One of the trickiest segfaults I tracked down:

We had this old and stable code that was writing and reading from some shared memory. One day out of the blue it started deadlocking and segfaulting, even with no recent changes to it.

It turned out to be an educational sequence of events:

- the library for daemonizing processes had a bug - it closed stdout but didn't open to /dev/null.

- our shared memory then got stdout's file number.

- independently, a shared library had some code that started writing to stdout... now our shared memory.

- so the logs clobbered the shared memory

Was hard to track down until I used xxd to look at the shared memory.

makecheck · on Jan 18, 2021

When two functions with the same name are ‘extern “C”’ for example, the compiler/linker will pick only one of them and which one is undefined. The choice could even change the next time you build. I’m not sure if compilers/linkers warn about this now but they certainly didn’t warn about it back when I first discovered this on a project.

And of course, the outcome ranges from nothing (if both copies happen to be identical), to slightly off (e.g. one dependency had a slightly older version of the function), to downright wrong (e.g. crash in this case).

ncmncm · on Jan 18, 2021

Maybe the lesson is that languages that don't explicitly support namespaces are pernicious.

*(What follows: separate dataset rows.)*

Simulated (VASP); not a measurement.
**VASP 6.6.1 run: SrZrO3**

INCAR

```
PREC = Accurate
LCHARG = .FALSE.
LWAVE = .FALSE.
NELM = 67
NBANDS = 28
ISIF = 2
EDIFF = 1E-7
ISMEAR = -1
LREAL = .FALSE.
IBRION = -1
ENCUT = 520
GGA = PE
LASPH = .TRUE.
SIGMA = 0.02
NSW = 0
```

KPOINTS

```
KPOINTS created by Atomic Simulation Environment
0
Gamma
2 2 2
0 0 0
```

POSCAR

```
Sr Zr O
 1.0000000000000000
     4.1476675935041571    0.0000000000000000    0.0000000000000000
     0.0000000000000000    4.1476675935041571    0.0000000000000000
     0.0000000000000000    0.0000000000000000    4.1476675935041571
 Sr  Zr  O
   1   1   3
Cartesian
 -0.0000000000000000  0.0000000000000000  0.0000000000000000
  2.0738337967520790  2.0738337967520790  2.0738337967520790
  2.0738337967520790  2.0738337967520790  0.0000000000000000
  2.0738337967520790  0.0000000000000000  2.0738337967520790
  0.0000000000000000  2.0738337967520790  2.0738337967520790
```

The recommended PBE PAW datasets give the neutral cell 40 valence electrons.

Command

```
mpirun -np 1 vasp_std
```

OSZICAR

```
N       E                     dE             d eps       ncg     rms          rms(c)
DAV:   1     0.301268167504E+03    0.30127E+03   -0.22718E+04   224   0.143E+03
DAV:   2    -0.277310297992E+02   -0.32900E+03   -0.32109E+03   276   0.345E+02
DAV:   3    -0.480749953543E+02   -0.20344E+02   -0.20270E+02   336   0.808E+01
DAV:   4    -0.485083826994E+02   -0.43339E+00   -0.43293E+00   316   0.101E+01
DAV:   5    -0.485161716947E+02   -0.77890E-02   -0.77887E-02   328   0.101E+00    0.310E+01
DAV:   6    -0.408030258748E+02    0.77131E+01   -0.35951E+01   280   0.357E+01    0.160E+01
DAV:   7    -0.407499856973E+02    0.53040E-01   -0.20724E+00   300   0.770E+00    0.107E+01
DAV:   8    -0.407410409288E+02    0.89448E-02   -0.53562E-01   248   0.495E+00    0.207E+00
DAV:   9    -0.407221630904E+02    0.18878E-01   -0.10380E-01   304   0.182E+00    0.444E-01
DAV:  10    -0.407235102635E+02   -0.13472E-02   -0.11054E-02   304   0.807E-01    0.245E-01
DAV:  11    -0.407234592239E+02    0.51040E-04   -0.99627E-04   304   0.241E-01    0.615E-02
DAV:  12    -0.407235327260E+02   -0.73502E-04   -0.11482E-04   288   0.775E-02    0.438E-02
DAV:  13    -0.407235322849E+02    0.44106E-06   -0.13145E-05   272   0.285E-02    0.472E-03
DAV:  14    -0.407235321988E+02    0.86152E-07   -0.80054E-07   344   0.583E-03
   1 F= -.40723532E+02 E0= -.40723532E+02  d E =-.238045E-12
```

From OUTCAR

Just compiling the original app and its static dependencies with a C++ compiler would fix this, because send_socket's linkage name would get the arguments mangled in.

After that, the code could use modern C++ features, and get incrementally more maintainable.

jeffrallen · on Jan 18, 2021

Tl;dr: dynamic linking results in calling code you didn't mean to.

One of many reasons that reliable systems use static linking.

s_gourichon · on Jan 18, 2021

Is it really needed to go as far as ditching dynamic linking and its benefits? Export only symbols intended to be called from outside, with a prefix, problem solved.

From TFA:

> This is a great opportunity to remind everyone: don’t use generic function names like this in your shared libraries, at least not in your exported symbols! You could easily run into a situation similar to this one. In my opinion, prefixes are definitely a good idea for your library’s exported symbols. In this case, both libusbmuxd and Samba were breaking that guideline.

> (...) dynamic libraries on Linux export all symbols by default unless you specify otherwise.

> libusbmuxd already fixed this on their end quite a while ago — they now only export functions intended to be public, which have a usbmuxd_ or libusbmuxd_ prefix

jcelerier · on Jan 18, 2021

> Export only symbols intended to be called from outside, with a prefix, problem solved.

any solution that depends on the goodwill of a third party is a 100% no-go

bhawks · on Jan 18, 2021

A common argument around dynamic linking is that it makes security updates easier.

This seems like a weak argument as an update could easily introduce new bugs with a security impact as well. Static linking gives a tested, known good executable. Running untested combos of libraries gives me some anxiety.

choeger · on Jan 18, 2021

It's not really about static vs. dynamic linking IMO. The point with ld is that the distribution has one central point for linking. If static linking with go, rust, C, etc. would work in a similar fashion, each executable could be shipped with a "re-link" script and the distribution could again provide security patches efficiently.

But when linking happens in some poorly maintained script, inside a custom build systen, written in two or more languages, running inside a docker container, executed by some year-old CI integration, patching security issues becomes impossible.

strictfp · on Jan 18, 2021

The argument is made on a system level, not on a single binary level.

Given many dynamically linked binaries, it's relatively easy to patch say OpenSSL on a system.

If all binaries are statically linked, you need to relink all binaries and push new versions of each one.

StreamBright · on Jan 18, 2021

I think it is very hard to quantify problem. In my experience once you have a security policy about updates it is equally easy to update statically and dynamically linked software. The real problem is that most companies do not care. On the other hand, if many application are running in Docker today does it matter if that app has static or dynamic linking?

xeromal · on Jan 18, 2021

The article says he used static linking. A dependency of a dependency didn't.

flqn · on Jan 18, 2021

I don't think static linking saves you here. This looks to be caused by an ODR violation (the "one definition rule"). The linker has two symbols with the same identifier and has to choose one.

mkj · on Jan 18, 2021

Static linking would error out with something like

  bar.c:(.text+0x0): multiple definition of `socket_send'

at compile time. (edit: I mean static linking everything including third party libraries)

DarkmSparks · on Jan 18, 2021

it was statically linked.

the issue was caused by another dynamically linked library referencing a different library at run time on a different linux distro than it was built on.

even says as much in the article.

vardump · on Jan 18, 2021

Perhaps this should trigger a warning. Or even an error with an option to provide (or generate with a known good configuration) an exclusion list for those.

Yeah, there are probably a lot of ways this would still cause issues. In any larger project with non-trivial dependencies, C-ABI generates a lot of extra work. At least without decorated (= mangled) function names...

josteink · on Jan 18, 2021

> Tl;dr: dynamic linking results in calling code you didn't mean to.

Way to show you didn't read the linked article. Because in it he even mentions he used static linking.

So that alone won't always save you.